Don't let him fool you: beneath the cold exterior beats a heart of pure stone.
--Dayna on Kerr Avon
Ok, so this isn't primarily a post about
Firefly vs.
Blake's 7. It's really about
Blake's 7, and I'm only mentioning
Firefly at all because I find it impossible to talk about
Blake's 7 without calling Joss Whedon to task for failing to acknowledge the significant debt
Firefly owes it.
Yes, they're (very) different shows. The characters, plots, themes, setting - it's all different, and I get that, OK? And yes,
Firefly has other influences. I get that too. And yes,
Firefly is original enough that I don't think Whedon needs to worry about having plagiarized anyone. It's just that ... well, many of these other influences get the traditional scifi wink in
Firefly, and I don't see why
Blake's 7 should be the exception.
The Forbidden Planet, to take one prominent example, gets credit in
Serenity when a shuttle with the designation
C57D lands on the planet
Miranda. This sort of nod is par-for-the-course in Scifi. As a genre, it's remarkably forgiving about borrowing ideas (well, except for
Harlan Ellison, of course), and it's just good manners to give your trailblazers a nod, however insider and surreptitious. But I don't recall seing so much as a single unmistakable reference to
Blake's 7 in
Firefly, and that's unforgivable - because whatever the other influences on
Firefly might have been,
Blake's 7 was clearly the strongest.
And don't try the "Whedon probably doesn't know what
Blake is" line either. He lived in the UK as a student from 1980-82 - when the show was still on the air and drawing as many as 10 million viewers (a fifth of the entire population of the UK) for certain episodes. He's seen it, and it influenced him - period. The striking parallels between the two shows are not coincidence. In
Blake it's the Federation, in
Firefly it's the Alliance, but what's in a name? Both shows are about a group of outlaws living on the frontier of a totalitarian society. Both shows feature crews of people whose devotion to the idealistic captain's cause runs the entire specrtum from loyal to purely self-serving. Both shows use the tension between the differing motivations of the the crewmembers as the main storytelling spring. Both shows pride themselves on their gritty, "realisitc" protrayal of life on the frontier. Both are a bit cynical about the chances for human nature ever improving, technology evolve though it may. Both showcase, rather than dwell on the tragedy of, their main characters' flaws.

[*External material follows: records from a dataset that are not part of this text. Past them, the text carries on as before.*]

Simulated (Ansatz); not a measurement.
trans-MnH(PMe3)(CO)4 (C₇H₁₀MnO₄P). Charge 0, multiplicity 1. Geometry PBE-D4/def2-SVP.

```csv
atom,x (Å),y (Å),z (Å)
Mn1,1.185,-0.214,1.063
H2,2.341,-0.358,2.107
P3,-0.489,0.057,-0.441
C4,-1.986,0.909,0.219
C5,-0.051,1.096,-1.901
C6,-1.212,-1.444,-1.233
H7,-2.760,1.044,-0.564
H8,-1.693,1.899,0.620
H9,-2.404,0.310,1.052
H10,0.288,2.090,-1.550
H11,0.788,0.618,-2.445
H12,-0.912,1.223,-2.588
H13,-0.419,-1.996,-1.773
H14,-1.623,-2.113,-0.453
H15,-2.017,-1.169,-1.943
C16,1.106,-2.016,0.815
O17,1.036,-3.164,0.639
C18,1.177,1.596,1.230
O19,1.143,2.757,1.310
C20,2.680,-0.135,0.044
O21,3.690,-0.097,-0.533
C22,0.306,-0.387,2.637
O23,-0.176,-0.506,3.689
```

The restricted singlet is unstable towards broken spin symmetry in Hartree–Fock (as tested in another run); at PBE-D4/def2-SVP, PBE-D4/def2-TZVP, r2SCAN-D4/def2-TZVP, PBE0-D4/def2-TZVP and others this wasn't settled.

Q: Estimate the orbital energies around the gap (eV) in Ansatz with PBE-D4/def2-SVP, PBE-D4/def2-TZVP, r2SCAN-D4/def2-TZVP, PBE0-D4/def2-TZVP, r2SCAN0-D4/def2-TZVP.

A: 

And it's also true that I like
Blake a lot better than
Firefly. Mostly this column is about trying to work out why I like
Blake at all, really - so a bit of a passing shot at
Firefly isn't out of the question.
I like
Firefly, but I have my reservations about it. If I had to put words to it, I would say that it fails on two (highly related) counts. First, genre fiction is
all about wish-fulfillment, and I'm not terribly sure what wishes are being fulfilled in
Firefly. I admit it also took a bit to sniff it out in
Blake, but I think I got it (and it's that we all want to be Avon - more on that in a minute). The other is - call me old fashioned - that scifi should be about the
Sense of Wonder ... which
Firefly just isn't.
It's this second failing that kills it for me. If there's no "sensawunder," then there's no need for something to be scifi. And that's how I feel about
Firefly. It's a good story, but it doesn't need to be - and therefore
shouldn't be - science fiction. And that expands nicely into the first reason: if there's not going to be any wish fulfillment, it doesn't need to be genre TV
of any kind. It should've just been a regular drama.
Genre fiction is profoundly escapist. That's its purpose. And though the (preceived) in-your-face pessimism may obscure the fact for a lot of people, few shows are as escapist as
Blake. As genre fiction, it's a truly rare gem. Wish-fulfillment?
Blake has it in spades - and it's all in the top three reasons people watch the show: (1) Avon, (2) Avon, and (3) Avon.
Blake's 7 fans all want to be Avon. Although I'm sure Terry Nation didn't intend it at the outset (actually, he didn't intend anything at the outset - he's on record saying that the idea for
Blake's 7 was an off-the-cuff, ad libed dodge at a program planning meeting when he had to give the Beeb executives
something), Avon scratches an itch that desperately needed scratching by the late 1970s. Let's call it the "Spock itch."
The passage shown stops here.